In this blog, we discuss the merits of dimensional data modeling in the modern data stack given technology advancements in recent years. We dive into how to think about dimensional data modeling in context of defining requirements for analytics specifically.

Technology in the data and analytics industry has taken giant leaps forward, leading many organizations to question if the old ways of working are still valid. Historically, dimensional data modeling was accepted as one of the best standards to present data for business user consumption in data warehouses.

The (re)rise of the data warehouse as a central concept in modern cloud data platform technologies has led to the important question: Is dimensional data modeling still relevant in the modern data stack?

Yes, specifically for defining requirements and creating a modular solution that presents data for analytics.

Before we dive into the nuances and the question of dimensional data modeling specifically, I think it is valuable to consider the broader context of data modeling generally. In my experience, the definition and purpose of data modeling are often misunderstood by data and analytics professionals.

What is Data Modeling and How is it Related to Analytics?

Data modeling is a discipline that is widely applicable to any intersection of people, data, and technology. It is a well-defined approach to gain agreement on business needs, to understand requirements, to establish a business solution, and to create a technical design artifact.

Without modeling data, you create risk in technical projects by allowing for unchecked assumptions to creep into your technical designs. This can lead to incredibly costly mistakes and failed implementations, especially for (but not limited to) analytics projects.

Although data models are often thought of as purely technical design artifacts, that is not their primary purpose.

A data model is primarily a communication and consensus building tool—a way to explain information, gain agreement, and mitigate risk from unchecked assumptions.

The Categories of Data Modeling: From Conceptual to Dimensional

In his book, Data Modeling Made Simple, Steve Hoberman helpfully describes data models as “wayfinding tools designed with the single purpose of simplifying complex information in our real world”, working to build consensus from people with different backgrounds, experiences, and perspectives.

Hoberman describes data models in three different general categories—conceptual, logical, and physical.

  • A conceptual data model represents business needs within a defined scope.
  • A logical data model represents the business solution.
  • A physical data model represents the technical solution.

There is great value in starting any analytics-related project by creating conceptual models as you gather requirements and delve into business rules, especially since these models define the needs of the business within a defined scope. Conceptual data modeling allows you to tease out nuances and bring forth diverse perspectives to have a more complete understanding of how the business works, to avoid major gotchas down the road caused by misunderstandings and missing requirements.

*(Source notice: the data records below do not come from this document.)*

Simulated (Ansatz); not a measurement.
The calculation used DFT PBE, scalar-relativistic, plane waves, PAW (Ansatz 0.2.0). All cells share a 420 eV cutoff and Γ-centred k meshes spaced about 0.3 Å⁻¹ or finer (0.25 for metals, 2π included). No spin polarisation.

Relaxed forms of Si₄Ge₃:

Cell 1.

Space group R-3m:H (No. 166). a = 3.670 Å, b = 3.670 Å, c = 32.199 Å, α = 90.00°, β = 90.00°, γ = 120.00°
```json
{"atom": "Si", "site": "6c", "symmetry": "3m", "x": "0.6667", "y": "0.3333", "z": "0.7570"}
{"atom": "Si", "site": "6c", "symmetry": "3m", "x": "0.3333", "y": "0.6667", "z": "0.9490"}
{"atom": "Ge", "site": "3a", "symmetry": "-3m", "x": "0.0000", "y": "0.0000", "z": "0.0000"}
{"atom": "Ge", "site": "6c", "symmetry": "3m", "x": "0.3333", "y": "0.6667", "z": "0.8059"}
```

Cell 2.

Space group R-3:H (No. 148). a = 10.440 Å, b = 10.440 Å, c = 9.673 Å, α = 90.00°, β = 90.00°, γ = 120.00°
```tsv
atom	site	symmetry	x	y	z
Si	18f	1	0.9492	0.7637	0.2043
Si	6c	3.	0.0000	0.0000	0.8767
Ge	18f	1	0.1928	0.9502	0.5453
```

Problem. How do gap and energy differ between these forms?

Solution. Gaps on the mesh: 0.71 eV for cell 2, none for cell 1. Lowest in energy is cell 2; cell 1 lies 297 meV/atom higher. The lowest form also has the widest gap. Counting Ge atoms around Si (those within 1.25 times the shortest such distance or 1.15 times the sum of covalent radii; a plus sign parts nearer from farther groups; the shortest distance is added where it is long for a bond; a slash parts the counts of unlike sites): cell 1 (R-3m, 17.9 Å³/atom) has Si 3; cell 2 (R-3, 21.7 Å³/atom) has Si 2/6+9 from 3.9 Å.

With a conceptual data model in hand, the next step for an analytics project is to translate it into a dimensional data model.

What is Dimensional Data Modeling?

In 1996, Ralph Kimball broadly introduced the concept of dimensional data modeling to the world. Over the next twenty years, organizations of all sizes adopted dimensional modeling as the way to present data in a data warehouse for business user consumption via reports and dashboards aimed at supporting decision making.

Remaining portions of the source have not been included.